Tony Blair came to the view that Gordon Brown would be a disaster as prime minister and that Labour could not win the 2010 general election, he reveals in his long awaited memoirs.
"It was never going to work," Blair writes of Brown's three years in No 10, arguing that the former chancellor had "zero emotional intelligence" and fatally abandoned the New Labour formula.
Blair's memoir contains a passionate defence of the war in Iraq and of New Labour's public service and welfare reform plans, which the former prime minister believes his successor abandoned.
Although he refuses directly to endorse any candidate for the Labour leadership, he also makes a number of comments which are likely to be interpreted as criticism of Ed Miliband, vying with his brother David in a contest which reaches a climax as party members receive their ballot papers on Wednesday.
In the book and in his only pre-publication interview, Blair reveals that:
• Brown personally threatened to bring him down over the loans for honours scandal in 2006, before offering to stay his hand in return for the abandonment of Lord Turner's plans to reform pensions.
• He feels intense "anguish" over the lives lost in the Iraq war and failed to "guess the nightmare that unfolded".
• He believes Labour was wrong to ban fox hunting and pass the freedom of information act which is "not practical" for good government.
Blair nails his policy colours to the mast in his memoir by launching a sustained attack on the belief that the financial crisis means that voters want the return of the state as a major economic player. In remarks that will be seen as an implied attack on Ed Miliband and Ed Balls, Blair says voters will not elect a party which fails to offer a credible attack on the deficit.
In the interview, the former prime minister says "I adore the Labour party" – but warns Labour that if its attack on the Conservative-Lib Dem coalition "defaults to a 'Tory cutters and Lib Dem collaborators' mantra", then it will win some short-term popularity, but not be elected to government.
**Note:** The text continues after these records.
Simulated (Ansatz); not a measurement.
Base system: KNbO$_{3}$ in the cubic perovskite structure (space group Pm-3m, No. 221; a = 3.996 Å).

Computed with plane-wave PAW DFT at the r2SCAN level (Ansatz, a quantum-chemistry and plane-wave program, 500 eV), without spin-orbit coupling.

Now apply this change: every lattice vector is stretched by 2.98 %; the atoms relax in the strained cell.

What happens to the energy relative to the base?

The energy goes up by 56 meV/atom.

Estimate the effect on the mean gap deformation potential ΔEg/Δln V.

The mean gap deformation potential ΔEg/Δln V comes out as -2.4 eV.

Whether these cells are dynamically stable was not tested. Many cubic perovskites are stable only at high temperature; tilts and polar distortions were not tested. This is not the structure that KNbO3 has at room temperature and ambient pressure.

Speaking to the Guardian before he left for White House talks on the Middle East peace process, Blair said that his 700-page memoir showed New Labour would in time come to be seen as a "great reforming government" in which Brown played a very significant positive part. But his book reveals numerous occasions on which the struggle between the two New Labour titans sapped the strength and direction of the government, leading Blair to delay his handover to his chancellor.
"It is easy to say now, in the light of his tenture as prime minister, that I should have stopped it," Blair writes. But he would have been wrong to have sacked Brown as chancellor or to have campaigned against him becoming Labour leader. "At his best, his intellect and energy were vast and beneficial to the country," Blair writes.
However, Blair confirms in his interview with the Guardian that he believed Brown would be a "disaster" as prime minister unless he committed himself to the New Labour path laid out by his predecessor. "Labour won when it was New Labour," Blair writes in his memoir. "It lost because it stopped being New Labour."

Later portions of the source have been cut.